As a native Manhattanite, I can tell you it isn't just visitor's good feelings. Esp in the bars, people are MUCH more approaching. I actually find the East Village gay bars the most so, while the Eagle is surprisingly less so (for me).

We have a different version of the people suckiness in Boston, but the effect is the same as in DC. Very hard to talk to folks or have them talk to you. I'd bet it's worse here than DC. So, I often find the NY experience refreshing.

And then there's SF. (Drifts off into memories....)

Tim said:

*avoiding long winded tirade about how nice things are in NYC*
Nice shoes!

Sean said:

If you want to meet some crazy-ass walk-until-you-drop homos, try Berlin. "Shall we walk? It's not far?" usually meant an hour of hoofing it as buses, streetcars, and trains went zipping past us.

Marty said:

Sorry hear you're dead inside. There must be something we can do about that! :^) Dig the shoes!!

Jeffrey said:

And here every time I am in DC on business and I see you out, I secretly hope you'll come up and bite my neck or something.
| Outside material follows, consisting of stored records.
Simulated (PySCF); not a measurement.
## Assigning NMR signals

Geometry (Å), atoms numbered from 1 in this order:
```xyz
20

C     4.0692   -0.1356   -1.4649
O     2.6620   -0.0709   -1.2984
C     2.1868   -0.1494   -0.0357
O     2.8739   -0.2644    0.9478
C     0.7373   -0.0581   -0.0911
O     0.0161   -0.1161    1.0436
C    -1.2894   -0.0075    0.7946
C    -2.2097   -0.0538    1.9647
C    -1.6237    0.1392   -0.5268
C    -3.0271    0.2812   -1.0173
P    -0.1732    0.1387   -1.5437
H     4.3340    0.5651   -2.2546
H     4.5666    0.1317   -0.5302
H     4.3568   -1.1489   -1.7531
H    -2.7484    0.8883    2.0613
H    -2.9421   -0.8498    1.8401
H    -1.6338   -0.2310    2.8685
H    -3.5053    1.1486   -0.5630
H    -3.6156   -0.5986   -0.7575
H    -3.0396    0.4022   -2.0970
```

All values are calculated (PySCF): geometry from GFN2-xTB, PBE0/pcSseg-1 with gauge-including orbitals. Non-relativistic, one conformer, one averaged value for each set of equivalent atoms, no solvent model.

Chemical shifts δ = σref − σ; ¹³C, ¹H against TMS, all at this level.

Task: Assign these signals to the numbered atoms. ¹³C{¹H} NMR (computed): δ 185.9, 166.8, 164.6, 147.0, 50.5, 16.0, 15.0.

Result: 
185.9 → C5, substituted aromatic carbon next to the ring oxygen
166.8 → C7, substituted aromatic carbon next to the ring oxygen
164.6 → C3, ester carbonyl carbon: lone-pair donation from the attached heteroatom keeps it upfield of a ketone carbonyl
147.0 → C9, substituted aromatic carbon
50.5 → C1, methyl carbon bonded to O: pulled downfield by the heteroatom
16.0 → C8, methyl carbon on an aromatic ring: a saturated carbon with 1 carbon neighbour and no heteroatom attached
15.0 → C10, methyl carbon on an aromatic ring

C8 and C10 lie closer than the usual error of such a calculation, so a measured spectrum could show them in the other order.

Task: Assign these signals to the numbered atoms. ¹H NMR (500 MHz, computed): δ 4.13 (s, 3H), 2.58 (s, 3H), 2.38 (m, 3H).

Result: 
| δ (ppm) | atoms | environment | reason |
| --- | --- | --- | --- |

copp3rred.wordpress.com Author Profile Page said:

Your assumption that high levels of education somehow correlates with sociability is likely not supported by evidence. Asperger's anyone?

207guy said:

Hey! Maine isn't that far!
:)

DougT said:

I have always had a special fondness for blue morpho iridescent butterflies.

cb said:

Damn- I already hate clowns. Now I gotta start hating bunnies too?